Replicating the Canada zero-carbon cracker project in the US by retrofitting existing cracker sites to use circular hydrogen and capturing and storing the CO2 would go a long way for Dow to achieve its net-zero carbon emissions target.

“Think about [what we’re doing in] Canada. You’re talking about reducing close to 2m tonnes/year of CO2 emissions and the new cracker that’s built will have zero to begin with. If you can replicate that in the US Gulf Coast a couple times, pretty quickly you’re on your way to the net-zero target by 2050 or sooner,” he added.

Dow’s newest cracker – its Texas-9 cracker in Freeport, Texas, US, is the lowest carbon emissions project on the US Gulf Coast with 60% lower emissions than the average in Dow’s fleet, even without employing hydrogen and CCS, according to the company.

“We will build off of that and go to Canada, and take the emissions to zero. And I think that tells us there is a possibility beyond Canada, to come to the US,” said Fitterling.
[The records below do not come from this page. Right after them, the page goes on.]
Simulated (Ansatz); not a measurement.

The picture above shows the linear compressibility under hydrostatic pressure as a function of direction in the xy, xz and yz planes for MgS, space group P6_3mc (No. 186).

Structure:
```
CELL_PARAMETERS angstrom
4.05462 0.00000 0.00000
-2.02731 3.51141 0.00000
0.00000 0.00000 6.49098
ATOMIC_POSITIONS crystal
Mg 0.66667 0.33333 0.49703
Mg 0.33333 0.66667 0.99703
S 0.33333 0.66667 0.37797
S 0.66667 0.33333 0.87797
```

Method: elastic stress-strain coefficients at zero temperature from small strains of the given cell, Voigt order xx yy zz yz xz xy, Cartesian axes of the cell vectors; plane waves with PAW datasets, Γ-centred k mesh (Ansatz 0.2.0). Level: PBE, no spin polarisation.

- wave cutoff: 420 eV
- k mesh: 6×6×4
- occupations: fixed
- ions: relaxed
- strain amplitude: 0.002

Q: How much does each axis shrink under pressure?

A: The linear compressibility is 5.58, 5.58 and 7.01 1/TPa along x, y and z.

In the meantime, Dow also plans to use the same circular hydrogen technology to retrofit one of its crackers in Terneuzen, the Netherlands, he added.

The hydrogen plant in Terneuzen is expected to start up in 2026 and allow Dow to reduce CO2 emissions by around 1.4m tonnes/year – the equivalent emissions of more than 300,000 cars, according to the company.

“With some of the technologies and coming technologies that are being supported, we put together a very definitive path to 2050 to get our Scope 1 and 2 emissions to zero while still growing the company. That’s the driving force behind what we’re doing, and you see the consumer pull around the world – the fact that many people are concerned about what’s happening with the climate and wanting to see CO2 reduction,” said Fitterling.

“It’s been very motivating for the team. Here everybody has bought in to the journey that we’re on and I would say if anything, the internal pressure and external pressure is around: Can you go any faster than you’re going today?” he added.